A Rhetorical Question about the Fukushima 50
March 17, 2011
DAVID LEE MUNDY writes:
I wonder how many of the Fukushima 50, those risking their lives at the breached nuclear facility, are women?
Peter S. writes:
The apparent answer is none of them.
— Comments —
Joyce writes:
From The Daily Record, UK:
“One woman worker, Michiko Otsuki, spoke up for her “silent” colleagues at Tepco. She wrote in a blog: “The staff of Tepco have refused to flee and continue to work even at the peril of their own lives. Please stop attacking us.
“In the midst of the tsunami alarm (last Friday), at 3 a.m. in the night when we couldn’t even see where we going, we carried on working to restore the reactors from where we were, right by the sea, with the realisation that this could be certain death.
“The machine that cools the reactor is just by the ocean and it was wrecked by the tsunami. Everyone worked desperately to try and restore it.
“Fighting fatigue and empty stomachs, we dragged ourselves back to work.”

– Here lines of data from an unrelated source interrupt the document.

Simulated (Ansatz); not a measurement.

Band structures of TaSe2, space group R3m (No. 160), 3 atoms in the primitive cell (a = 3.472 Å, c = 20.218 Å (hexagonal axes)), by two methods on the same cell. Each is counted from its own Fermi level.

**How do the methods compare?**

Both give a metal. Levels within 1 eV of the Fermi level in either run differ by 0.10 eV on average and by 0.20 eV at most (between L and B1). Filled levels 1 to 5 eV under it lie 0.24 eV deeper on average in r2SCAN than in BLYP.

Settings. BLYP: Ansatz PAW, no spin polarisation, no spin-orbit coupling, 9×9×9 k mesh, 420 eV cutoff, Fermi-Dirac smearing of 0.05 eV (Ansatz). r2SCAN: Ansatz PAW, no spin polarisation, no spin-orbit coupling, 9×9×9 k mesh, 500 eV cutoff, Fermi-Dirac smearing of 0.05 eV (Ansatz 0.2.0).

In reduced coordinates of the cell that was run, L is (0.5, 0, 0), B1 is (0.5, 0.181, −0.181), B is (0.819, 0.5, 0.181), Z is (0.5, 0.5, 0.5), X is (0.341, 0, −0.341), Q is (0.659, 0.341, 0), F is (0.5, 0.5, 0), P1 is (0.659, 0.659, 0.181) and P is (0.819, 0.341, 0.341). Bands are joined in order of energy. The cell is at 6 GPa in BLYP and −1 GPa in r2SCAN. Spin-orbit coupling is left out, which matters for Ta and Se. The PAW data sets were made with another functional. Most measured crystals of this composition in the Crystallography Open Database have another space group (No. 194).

David Mundy and Peter S. seem to have spoken too soon about the lack of women workers at Fukushima willing to sacrifice their lives for the good of others.
Laura writes:
I don’t think women working at nuclear plants would be more likely to flee. I do think they would be less likely to be among those handling many days of grueling stress and highly complex mechanical work to fix a reactor.
Peter S. writes:
Without wishing to belabor the matter, it doesn’t appear that the quote above implies what the poster intends. An article from today’s Daily Mail, Courage of the Fukushima Fifty, which I recommend for its portrayal of deliberate courage and resolve in the face of mortally threatening crisis and which includes the excerpted quote above, specifies that the “Fukushima Fifty” – in fact a group of roughly 200 individuals working in shifts of 50 each – appears to be predominantly comprised of older male volunteers. It is possible that there are women among them – definitive information on their identities appears to be lacking in the press – but that even if there were, it would be unlikely that they would form more than a small minority. No doubt more information on the identity of these volunteers will be made available in time. In either case, the gravamen of the point raised by the original poster would hardly be altered. What is clear is that the female plant worker referenced in the quote above is not one of the “Fukushima Fifty” for the simple reason that, according to the Daily Mail’s article, she has “since sought safety” (another source indicates she was “evacuated from Fukushima No. 1 (Daiichi) on Monday”); this does not, of course, negate what danger she may have faced or courage she may have shown.